By Brian Wise.
RANDY NEWMAN – DARK MATTER (NONESUCH)
“Randy Newman is a national treasure,” observed Don Henley recently in an interview with The Los Angeles Times. “He’s a songwriter’s songwriter; a musician’s musician. He’s also probably the most misunderstood and underappreciated recording artist alive.”
“Sometimes, he’s kidding; other times he’s being serious,” continued Henley who is right on the money, “and sometimes, he’s being both, simultaneously. He is somehow able to take on stereotypes and make them both heroic and pathetic.”
Henley recalled how when he inducted Newman in to the Rock & Roll Hall of Fame in 2013 he noted that though Newman had been born in Los Angeles he spent many boyhood summers in New Orleans and that the Southern melting pot had an impact on his music. That is absolutely evident on Dark Matter – perhaps the most appropriately titled Newman album ever! There is music hall, light opera, touches of Stephen Foster and, occasionally rock ‘n’ roll. This some of the most sophisticated music we are likely to hear this year.

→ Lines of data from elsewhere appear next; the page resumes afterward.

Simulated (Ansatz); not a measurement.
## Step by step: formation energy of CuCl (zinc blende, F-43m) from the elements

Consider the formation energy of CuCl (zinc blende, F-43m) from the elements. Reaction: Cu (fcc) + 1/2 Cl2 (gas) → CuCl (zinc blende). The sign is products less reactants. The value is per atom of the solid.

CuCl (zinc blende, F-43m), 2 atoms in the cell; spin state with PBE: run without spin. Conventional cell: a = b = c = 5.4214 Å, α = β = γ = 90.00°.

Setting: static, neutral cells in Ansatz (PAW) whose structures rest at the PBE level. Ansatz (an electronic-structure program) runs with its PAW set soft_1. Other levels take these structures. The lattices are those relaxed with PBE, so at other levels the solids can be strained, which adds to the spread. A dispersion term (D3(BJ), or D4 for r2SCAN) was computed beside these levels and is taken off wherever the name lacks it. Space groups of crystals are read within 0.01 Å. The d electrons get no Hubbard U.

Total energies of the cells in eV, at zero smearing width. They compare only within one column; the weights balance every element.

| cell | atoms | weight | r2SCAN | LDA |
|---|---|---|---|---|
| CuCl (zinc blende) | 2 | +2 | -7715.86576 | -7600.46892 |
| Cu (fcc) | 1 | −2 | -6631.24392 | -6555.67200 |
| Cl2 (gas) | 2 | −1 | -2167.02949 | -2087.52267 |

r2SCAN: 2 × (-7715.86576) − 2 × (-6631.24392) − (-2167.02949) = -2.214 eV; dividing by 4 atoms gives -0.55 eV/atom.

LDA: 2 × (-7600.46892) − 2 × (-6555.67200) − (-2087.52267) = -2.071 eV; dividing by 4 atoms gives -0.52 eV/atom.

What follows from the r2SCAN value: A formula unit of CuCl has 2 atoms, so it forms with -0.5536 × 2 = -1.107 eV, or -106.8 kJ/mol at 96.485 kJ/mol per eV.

Dark Matter was recorded in Los Angeles and produced by long-time Newman collaborator Lenny Waronker, along with Mitchell Froom and David Boucher. The small studio ensemble includes Matt Chamberlain on drums, David Piltch on bass, Blake Mills on guitar with Mitchell Froom offering additional keyboard. It is the perfect combination for a recording where the voice and lyrics are foremost and it can also handle Newman’s musical twists and turns.
I keep thinkIng of the album as the soundtrack to a film of a novel such as John Kennedy Toole’s Confederacy of The Dunces or the music to a hit Broadway show.
The album’s nine songs, which include the scathing ‘Putin’ – released during the 2016 Presidential election campaign and hardly likely to endear him to Mr Trump – cover the full gamut of politics, religion, relatives, the blues and the complexities of modern life.
Of course, humour has been one of the major elements of Newman’s work since he began writing songs in the 1960s. ‘Old Kentucky Home’ released in 1970 – and also recorded by Ry Cooder as ‘My Old Kentucky Home (Turpentine & Dandelion Wine)’ for his 1970 self-titled album – was a backhander to the South that might have got Newman into some trouble.
I recall seeing Newman at Jazz Fest performing ‘Rednecks’ (originally on the 1974 album Good Old Boys) and being amazed that some people thought he was serious and booed him! (They were definitely rednecks). Ironically, it was the song ‘Short People’ that got him into the most trouble!
Nearly fifty years after his first album Newman has lost none of his biting wit! It is guaranteed to have him barred from the Christmas card list of both Trump and Putin and I imagine Newman would be delighted at that result. If 2008’s Harps and Angels was, as claimed, a sardonic send-off to the Bush era, Dark Matter is a frightening greeting to the next four years.
The ‘cinematic’ scope of Newman’s music can be heard from the opening song ‘The Great Debate’ which sprawls across eight minutes and encapsulates almost everything about what Newman does. One can only wonder what the film clip might be like! It is almost a mini-opera in execution and you can sense how Newman uses his skills as a renowned composer of music for films to craft his songs (in fact the word ‘song’ hardly seem adequate for some of these marvelous stories).
‘Brothers,’ which follows, is ostensibly a song about the Kennedys but morphs into a tribute to Cuban music in a style that is reminiscent of Van Dyke Parks. The operatic ‘Putin’ recalls ‘Political Science’ but is even more mocking in tone (Vlad will not be impressed). The jaunty ‘It’s A Jungle Out There’ might be a handbook for modern times as he sings wryly, ‘You know what’s in the water that you drink? Well I do and it’s amazing.’ It doesn’t get any cheerier. ‘Sonny Boy’ is about the bluesman’s stolen identity.
Then there is the other side of Newman, who like a lot of comedians uses his humour to disguise deeper thoughts – the really dark matter. ‘On The Beach’ is paean to the idyllic days of youth. ‘She Chose Me’ is gently self-deprecating. ‘Lost Without You,’ the story of a widower’s children visiting their mother for the final time is even sadder than the title suggests. ‘Wandering Boy’ finds Newman solo at the piano singing about his prodigal son. (“If you see him, lead him toward the light”).
Like the superb new David Rawlings album Poor David’s Almanack, Dark Matter seems like it has emerged from another era – one where truly great songwriting still matters. Wonderful.